China's youth look to Seoul for inspiration (New York Times) Updated: 2006-01-04 09:03
To young Chinese shoppers, it seemed not to matter that some of the products,
like New York Yankees caps or Japan's Astro Boy dolls, clearly have little to do
with South Korea. Or that most items originated, in fact, in Chinese factories.
At Korea City in the Xidan Shopping Center
in Beijing, shops offer a taste of South Korean styles.
[NYT] | "We know that the products at Korea
City are made in China," said Wang Ying, 28, who works for the local branch of
an American company. "But to many young people, 'Korea' stands for fashionable
or stylish. So they copy the Korean style."
From clothes to hairstyle, music to television dramas, South Korea has been
defining the tastes of many Chinese and other Asians for the past half decade.
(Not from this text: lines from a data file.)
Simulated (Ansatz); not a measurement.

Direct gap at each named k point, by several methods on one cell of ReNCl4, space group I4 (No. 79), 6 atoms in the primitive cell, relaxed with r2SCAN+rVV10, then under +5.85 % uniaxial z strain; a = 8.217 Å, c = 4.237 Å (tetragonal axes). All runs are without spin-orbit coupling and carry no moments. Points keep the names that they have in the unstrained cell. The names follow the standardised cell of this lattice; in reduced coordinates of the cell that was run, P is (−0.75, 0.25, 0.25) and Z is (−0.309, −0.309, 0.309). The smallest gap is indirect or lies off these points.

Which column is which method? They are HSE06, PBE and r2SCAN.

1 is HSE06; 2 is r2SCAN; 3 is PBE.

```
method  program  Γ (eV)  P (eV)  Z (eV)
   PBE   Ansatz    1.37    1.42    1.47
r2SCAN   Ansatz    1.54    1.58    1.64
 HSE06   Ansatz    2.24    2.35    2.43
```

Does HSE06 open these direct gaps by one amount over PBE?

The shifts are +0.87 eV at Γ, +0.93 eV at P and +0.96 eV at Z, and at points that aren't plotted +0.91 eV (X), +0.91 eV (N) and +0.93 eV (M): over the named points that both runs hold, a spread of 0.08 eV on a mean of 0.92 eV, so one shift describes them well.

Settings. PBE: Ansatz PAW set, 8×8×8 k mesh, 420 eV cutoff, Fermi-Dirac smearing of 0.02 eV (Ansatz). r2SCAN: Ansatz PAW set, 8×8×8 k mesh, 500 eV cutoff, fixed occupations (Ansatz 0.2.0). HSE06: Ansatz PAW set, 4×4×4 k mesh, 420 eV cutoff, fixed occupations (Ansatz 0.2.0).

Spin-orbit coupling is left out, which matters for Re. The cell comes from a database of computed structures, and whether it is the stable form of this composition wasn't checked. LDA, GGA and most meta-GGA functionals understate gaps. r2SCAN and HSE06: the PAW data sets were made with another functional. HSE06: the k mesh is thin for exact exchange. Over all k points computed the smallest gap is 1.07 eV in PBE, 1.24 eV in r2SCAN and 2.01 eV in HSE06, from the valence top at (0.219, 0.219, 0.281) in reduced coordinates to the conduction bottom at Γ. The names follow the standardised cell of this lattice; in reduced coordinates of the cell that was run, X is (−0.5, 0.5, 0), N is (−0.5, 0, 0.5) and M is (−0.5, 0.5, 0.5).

As part of what the Chinese call the Korean Wave of pop culture, a television
drama about a royal cook, "The Jewel in the Palace," is garnering record ratings
throughout Asia, and Rain, a 23-year-old singer from Seoul, drew more than
40,000 fans to a sold-out concert at a sports stadium in Beijing in
October.
But South Korea's "soft power" also extends to the material and spiritual
spheres. Samsung's cellphones and televisions are symbols of a coveted
consumerism for many Chinese. Christianity, in the evangelical form championed
by Korean missionaries deployed throughout China, is finding Chinese converts
despite Beijing's efforts to rein in the spread of the religion. South Korea
acts as a filter for Western values, experts say, making them more palatable to
Chinese and other Asians.
For a country that has been influenced by other cultures, especially China
but also Japan and America, South Korea finds itself at a turning point in its
new role as exporter.
The transformation began with South Korea's democratization in the late
1980's, which unleashed sweeping domestic changes. As its democracy and economy
have matured, its influence on the rest of Asia, negligible until a decade ago,
has grown accordingly. Its cultural exports have even caused complaints about
cultural invasion in China and Vietnam.
Historically, Christianity made little headway in East Asia, except in South
Korea, whose population is now about 30 percent Christian and whose overseas
missionary movement is the world's second largest after the United States.
Today, in China, South Korean missionaries are bringing Christianity with an
Asian face. South Korean movies and dramas about urban professionals in Seoul,
though not overtly political, present images of modern lives centering on
individual happiness and sophisticated consumerism.